Even as the mad rush to develop the Fayetteville Shale slows, the pipeline construction business in Arkansas remains viable.

The shale boom attracted pipeline construction companies to Arkansas. Indian company Welspun Tubular LLC, for example, employs 800 at its 700-acre Little Rock Port location. That company has continually reinvested in its Little Rock facility since it appeared in 2007, and it announced another expansion last year.

Smaller companies showed up too: Southern Pipeline Construction Co. Inc. started in Searcy in 2007. Circle K of Arkansas moved from Oklahoma to Rose Bud (White County) the same year. Butch Crain Construction Inc., a subsidiary of Crain Brothers Inc. of Grand Chenier, La., moved its operations from Louisiana to Damascus (Faulkner County) in 2005. All of those companies are still doing business.

Weber Fontenot, general manager at Butch Crain Construction, said business has shrunk, but the work is still there.

“At one time we had 225 people; now we have 50 people,” he said. “Most of the gas companies have completed their main line structures, and right now they’re completing what they call ‘loot,’ or their gathering systems.”

Butch Crain intends to stay another 20 to 30 years in Arkansas, and Fontenot said that dwindling construction business can be made up with maintenance jobs and construction of natural gas compressor stations.

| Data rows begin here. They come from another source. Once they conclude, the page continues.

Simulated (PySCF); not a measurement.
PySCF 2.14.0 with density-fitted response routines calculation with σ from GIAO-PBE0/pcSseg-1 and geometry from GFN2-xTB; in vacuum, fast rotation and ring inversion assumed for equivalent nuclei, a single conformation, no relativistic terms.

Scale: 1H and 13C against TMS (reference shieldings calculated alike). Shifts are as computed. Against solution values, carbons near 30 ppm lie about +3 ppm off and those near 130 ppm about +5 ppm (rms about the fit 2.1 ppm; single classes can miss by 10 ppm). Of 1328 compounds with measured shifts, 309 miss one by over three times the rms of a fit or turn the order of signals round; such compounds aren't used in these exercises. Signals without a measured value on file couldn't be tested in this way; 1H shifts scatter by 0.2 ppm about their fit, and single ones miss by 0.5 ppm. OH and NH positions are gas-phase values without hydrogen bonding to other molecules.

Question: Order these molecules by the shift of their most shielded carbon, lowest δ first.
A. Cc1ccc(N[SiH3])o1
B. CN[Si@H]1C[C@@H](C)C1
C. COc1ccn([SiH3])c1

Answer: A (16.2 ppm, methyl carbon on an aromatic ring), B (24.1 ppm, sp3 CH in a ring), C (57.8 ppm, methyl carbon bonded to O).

Pipeline projects are enormous feats of engineering: The Pegasus pipeline, the longest crude oil line in Arkansas, travels 850 miles from Illinois to Texas. (And that engineering is, of course, subject to weakness: Click here to read about the Mayflower spill.)

Pipelines are also monumentally expensive.

“When you’re looking at newer construction lines, one of the most well-known in the U.S. is the TransCanada Keystone pipeline,” said Peter Lidiak, pipeline director for the American Petroleum Institute. “Their going-in numbers for the project were somewhere around $4 billion to $7 billion, depending on which leg you’re looking at, and as much as $12 billion for the entire length.”

When completed, the Keystone would be almost 4,000 miles long. A little more than 2,000 miles of the Keystone has already been completed, with the remaining phases mired in political controversy.

The pipelines are generally split into two different types, one carrying liquid like crude oil and refined petroleum and the other carrying natural gas. According to the Pipeline & Hazardous Materials Safety Administration, the country has 175,000 miles of onshore and offshore petroleum pipes and more than 2.3 million miles of natural gas lines.

Arkansas alone has 30,171 miles of pipe, including 1,805 miles of oil and 28,366 miles of gas lines. Union County has the most mileage of oil lines, with 210; White County has the most gas miles, with 476.

“When you look within the two big categories, there are interstate and intrastate transmission lines,” Lidiak said. “Basically, they are the superhighways of energy products, moving refined products from a refinery to a marketing area, or they move natural gas from the production area to a processing plant to a city; then the local gas utility takes over from there.”

Smaller lines feed into the interstate and intrastate pipes to connect from a wellhead to a central gathering point.

Oil routes are divided into gathering systems, which collect crude oil from wells; crude oil systems, which pump crudes from the gathering systems to refineries; and refined systems, which move products like gasoline and kerosene from refineries to distribution terminals and consumers.

Building the Pipes

According to PHMSA, the process of building a pipeline starts with choosing a route, working with governmental entities and purchasing or acquiring land. A great deal of engineering goes into working around rugged terrain features and other obstacles.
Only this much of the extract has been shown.